Racism charge is misplaced

Hitting a low point in what was once — long, long ago — a proud career, Jesse Jackson raised the specter of George Wallace to protest a new injustice in Alabama: the hiring of an eminently talented white head football coach at the University of Alabama. Jackson has long since steered away from real rights issues and real victims — and now pimps himself out for the highest-profile causes, often where there is no victim.

After the Crimson Tide had to fire its still-new head coach Mike Price last month for a drunken night in a Florida strip club, the college scrambled to find a replacement. With spring workouts already under way and summer practice just around the corner, time was of the essence. But the Tide also needed a “brand name” that could help people quickly forget the whole Price affair. And a “brand name” is exactly what they found: Mike Shula, the 37-year-old son of coaching legend Don Shula.

In choosing Shula, the university didn’t choose Green Bay Packers assistant coach Sylvester Croom, a 17-year NFL coaching veteran. Normally, there would be no controversy here. Croom, however, is black. That’s where Jackson comes in. He is claiming racial bias, pointing out that Croom also was a standout Tide player in the early 1970s and subsequently spent 10 years there as an assistant coach. If that were the whole of the story, then maybe Jackson might be on to something.

Where Jackson’s fury turns to nonsense, though, is the simple fact that Shula also has an impressive resume. He, too, was a standout player for the Tide, and he has 15 years’ experience as an NFL assistant coach, including the last three with the Miami Dolphins. Further eroding Jackson’s flimsy case is that the Crimson Tide also interviewed — and passed on — an NFL head coach, Richard Williamson. Williamson, like Shula, is white. In other words, the University of Alabama chose one highly qualified candidate — one whose name creates instant media interest — over OTHER highly qualified candidates. Case closed.

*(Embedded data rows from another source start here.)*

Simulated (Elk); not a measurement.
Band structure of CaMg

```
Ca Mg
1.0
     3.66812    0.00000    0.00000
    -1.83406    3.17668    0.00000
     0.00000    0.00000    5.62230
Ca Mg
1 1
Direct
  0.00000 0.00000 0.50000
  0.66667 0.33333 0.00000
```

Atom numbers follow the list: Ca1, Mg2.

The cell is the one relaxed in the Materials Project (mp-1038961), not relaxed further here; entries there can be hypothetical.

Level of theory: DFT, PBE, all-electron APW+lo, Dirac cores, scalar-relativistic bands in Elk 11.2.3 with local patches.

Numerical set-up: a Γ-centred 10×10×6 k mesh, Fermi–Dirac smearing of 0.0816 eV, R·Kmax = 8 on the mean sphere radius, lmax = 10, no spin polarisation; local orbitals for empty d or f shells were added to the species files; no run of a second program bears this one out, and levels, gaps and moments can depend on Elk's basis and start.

Not for Jackson. “Wallace … blocked the doors many years ago (in Birmingham, Ala.),” Jackson told The Associated Press. “Now you got athletic departments closing the doors.”

Comparing the relatively straightforward selection process for a job to which few Americans even aspire to the basic struggle for equality in education is not just despicable, it is insulting to the people who still suffer the very real racism that permeates American society. America has made tremendous racial strides. But only a fool would argue that racism has become a relic of the past. Bigotry is more covert than overt, however, meaning Jackson’s theatrics trivialize real racism.

Earlier this year, researchers from the University of Chicago and the Massachusetts Institute of Technology released a study showing that identical resumes sent to employers — only the name listed on each was different — got very different responses. Those with “white” names, such as Neil, Greg, Emily and Jill, elicited 50 percent more replies from potential employers, on average, than those with “black” names such as Tamika, Ebony, Rasheed and Tyrone.

THAT is real racism. That is the kind of racism, though, in which Jackson has little interest. Where would the cameras be, after all, to watch him combat such bigotry with efforts to educate people about racism they might not even realize they’re committing?

On the biggest civil rights issue of our time, the ability to achieve a quality education, Jackson is involved. But not on the right side. The man who is so concerned about the rights of black NFL coaches to take over big-time college programs adamantly opposes giving a lifeline to poor children trapped in failing schools. Jackson rails against even modest proposals to provide a few thousand dollars annually to help send to private schools children who otherwise could not afford to go there. In short, he opposes giving poor children — many of whom are black — the very same opportunities he gave his children, who all went to private school.

By fighting equal education for poor children, it is Jackson who’s now blocking the schoolhouse doors.